The extraordinary story of St Paul’s Churchyard – the area of London that was a centre of social and intellectual life for more than a millennium.
St Paul’s Cathedral stands at the heart of London, an enduring symbol of the city. Less well known is the neighborhood at its base that hummed with life for over a thousand years, becoming a theater for debate and protest, knowledge and gossip.
For the first time Margaret Willes tells the full story of the area. She explores the dramatic religious debates at Paul’s Cross, the bookshops where Shakespeare came in search of inspiration, and the theatre where boy actors performed plays by leading dramatists. After the Great Fire of 1666, the Churchyard became the center of the English literary world, its bookshops nestling among establishments offering luxury goods.
This remarkable community came to an abrupt end with the Blitz. First the soaring spire of Old St Paul’s and then Wren’s splendid Baroque dome had dominated the area, but now the vibrant secular society that had lived in their shadow was no more.
“Margaret Willes offers a unique exploration of a lost world, centring on the publishing community which once clustered around St Paul’s Cathedral. Her fascinating book spans centuries, introduces an array of memorable characters, and offers important insights into an enthralling aspect of London’s history.” — Margarette Lincoln, author of London and the 17th Century.
“When St Paul’s Churchyard was destroyed by the Luftwaffe in December 1940, the ‘Second Great Fire of London’ obliterated centuries of London publishing history overnight. Now Margaret Willes offers us a thrilling and evocative resurrection of the stories buried beneath the ashes.” — Jerry White, author of The Battle of London 1939-45.

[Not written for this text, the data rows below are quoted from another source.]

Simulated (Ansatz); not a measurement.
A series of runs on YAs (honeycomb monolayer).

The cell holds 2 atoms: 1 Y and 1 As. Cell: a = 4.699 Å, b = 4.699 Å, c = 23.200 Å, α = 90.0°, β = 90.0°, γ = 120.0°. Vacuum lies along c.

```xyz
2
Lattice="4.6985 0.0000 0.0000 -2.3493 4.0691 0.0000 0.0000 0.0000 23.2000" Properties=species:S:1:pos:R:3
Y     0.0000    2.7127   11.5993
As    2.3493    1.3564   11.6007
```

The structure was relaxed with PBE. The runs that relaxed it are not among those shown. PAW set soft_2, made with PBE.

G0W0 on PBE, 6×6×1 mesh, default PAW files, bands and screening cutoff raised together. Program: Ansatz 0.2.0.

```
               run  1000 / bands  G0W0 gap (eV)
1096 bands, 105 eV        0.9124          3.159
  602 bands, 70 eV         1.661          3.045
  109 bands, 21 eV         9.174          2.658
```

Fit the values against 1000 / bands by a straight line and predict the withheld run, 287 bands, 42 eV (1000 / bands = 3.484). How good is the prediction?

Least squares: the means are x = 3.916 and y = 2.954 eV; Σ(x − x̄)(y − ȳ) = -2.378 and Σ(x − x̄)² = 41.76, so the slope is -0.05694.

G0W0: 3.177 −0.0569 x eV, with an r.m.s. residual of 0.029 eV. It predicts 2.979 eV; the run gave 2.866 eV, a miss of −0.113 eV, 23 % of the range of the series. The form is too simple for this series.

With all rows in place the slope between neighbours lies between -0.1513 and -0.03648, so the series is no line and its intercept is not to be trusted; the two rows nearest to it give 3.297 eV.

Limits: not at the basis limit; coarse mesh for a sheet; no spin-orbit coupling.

“A revelatory new insight into a part of London that I thought I knew well. I couldn’t put it down.” — Adrian Tinniswood, author of His Invention so Fertile: a life of Christopher Wren.
“This wonderfully evocative book recreates the business and bustle of an area that was the vibrant heart of London for over a millennium and the historic centre of the nation’s literary life. Once again, Margaret Willes demonstrates her gift for blending scholarly research and entertaining anecdote.” — George Goodwin, author of Benjamin Franklin in London.